Now back to (**) which is the thing we are trying to show:
4x1x2+9y1y2
=4x45(x0^2-15)/all over/75-x0^2) + 9((30-2x0x1)/3y0)((30-2x0x2)/3y0)
which eventually works out to be:
7200x0^2 - 180x0^4 - 67500 + 67500 - 7200x0^2 + 180x0^4 /all over/ (75-xo^4)(25-x0^2)

=0

but there must be an easier way, that's really messy...I tried it again and it came out messy again, so I just left it, it works anyway.

I'll post Q9 in a mo.

 

[Trev]

Dang, thanks DistantCube; i'll have a look through it now!

 

[DistantCube]

Ok now Question 9;
(I always use "//" as "all over")

angle between two lines; tan @ = | m1-m2 // 1+m1m2 |

at P:
dy/dx = dy/d@ . d@/dx
= b cos @ . 1/-asin@
m1= -b/a . cos@/sin@

at PS:
m2 = bsin@-0 // acos@-ae

at PS' : m3 = bsin@ // acos@+ae

therefore angle between tangent and PS:

tan a = | [-bcos@/asin@ - bsin@/a(cos@-e)] // [1 + -bcos@/asin@ . bsin@/acos@-e] |

work that through, cancelling etc, you end up with

-ab+abecos@ // [sin@(a^2(cos@+e)-b^2cos@]

Now, similarly;

tan b = | [-bcos@/asin@ - bsin@/(acos@+e)] // [1 + -bcos@/asin@ . bsin@/a(cos@+e)] |

working through and cancelling again, you end up with

| [-ab(cos^2@+sin^2@)-abecos@] // [sin@(a^2(cos@+e)-b^2cos@)]

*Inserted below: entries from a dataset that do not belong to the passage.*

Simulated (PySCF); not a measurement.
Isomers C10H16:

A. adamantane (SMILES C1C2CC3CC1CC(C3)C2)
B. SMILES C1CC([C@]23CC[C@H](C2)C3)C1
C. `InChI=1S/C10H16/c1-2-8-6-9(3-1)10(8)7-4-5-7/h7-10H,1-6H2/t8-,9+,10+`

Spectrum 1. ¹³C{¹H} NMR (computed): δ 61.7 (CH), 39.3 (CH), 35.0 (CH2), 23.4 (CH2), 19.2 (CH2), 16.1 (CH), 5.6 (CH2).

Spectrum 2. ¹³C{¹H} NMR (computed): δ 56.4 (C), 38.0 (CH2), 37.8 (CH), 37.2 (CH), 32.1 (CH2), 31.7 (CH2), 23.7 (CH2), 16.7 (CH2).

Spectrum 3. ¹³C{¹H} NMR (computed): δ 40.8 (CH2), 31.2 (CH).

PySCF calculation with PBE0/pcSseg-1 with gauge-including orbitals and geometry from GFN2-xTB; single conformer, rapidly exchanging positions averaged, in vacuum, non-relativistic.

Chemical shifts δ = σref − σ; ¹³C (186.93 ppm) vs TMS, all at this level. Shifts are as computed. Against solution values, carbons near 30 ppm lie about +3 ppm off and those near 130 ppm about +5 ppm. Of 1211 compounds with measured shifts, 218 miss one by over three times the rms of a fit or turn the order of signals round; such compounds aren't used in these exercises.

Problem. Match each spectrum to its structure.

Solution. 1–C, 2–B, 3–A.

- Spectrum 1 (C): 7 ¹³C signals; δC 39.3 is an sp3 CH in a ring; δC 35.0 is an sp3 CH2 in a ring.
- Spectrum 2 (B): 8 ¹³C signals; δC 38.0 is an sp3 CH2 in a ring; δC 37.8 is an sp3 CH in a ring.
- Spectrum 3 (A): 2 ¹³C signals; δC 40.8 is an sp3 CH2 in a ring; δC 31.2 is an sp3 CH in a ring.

we need to show they're the same, so we need: a=b

b^2=a^2(1-e^2)
a^2b^2=a^2e^2

for tan a;

= | ab(cos@-1) // sin@(a^2cos@-b^2cos@-a^2e)

which ends up as:

tan a = b/aesin@

and for tan b;

tan b = | [-ab-aecos@] // [sin@(a^2(cos@+e)-b^2cos@]

= | ab(1+ecos@) // [sin@(cos@(a^2e^2)+a^2e] |

<<< where did the negatives on the top line go? It's absolute value, we have two negatives, therefore its positive >>>

work that down we end up with, surprise surprise;

tan b = b/aesin@
=tan a

done.

 

[Trev]

Thanks DistantCube and Slide!

 

[Slidey]

Nobody has found an easy way?

 

[Trev]

It's up to you Slide. Maybe,
Templar? The other guy with the kool avatar? ngai? KeyPad?.....

 

[Captain pi]

(8)

I tried doing this, but ended giving up in disgust.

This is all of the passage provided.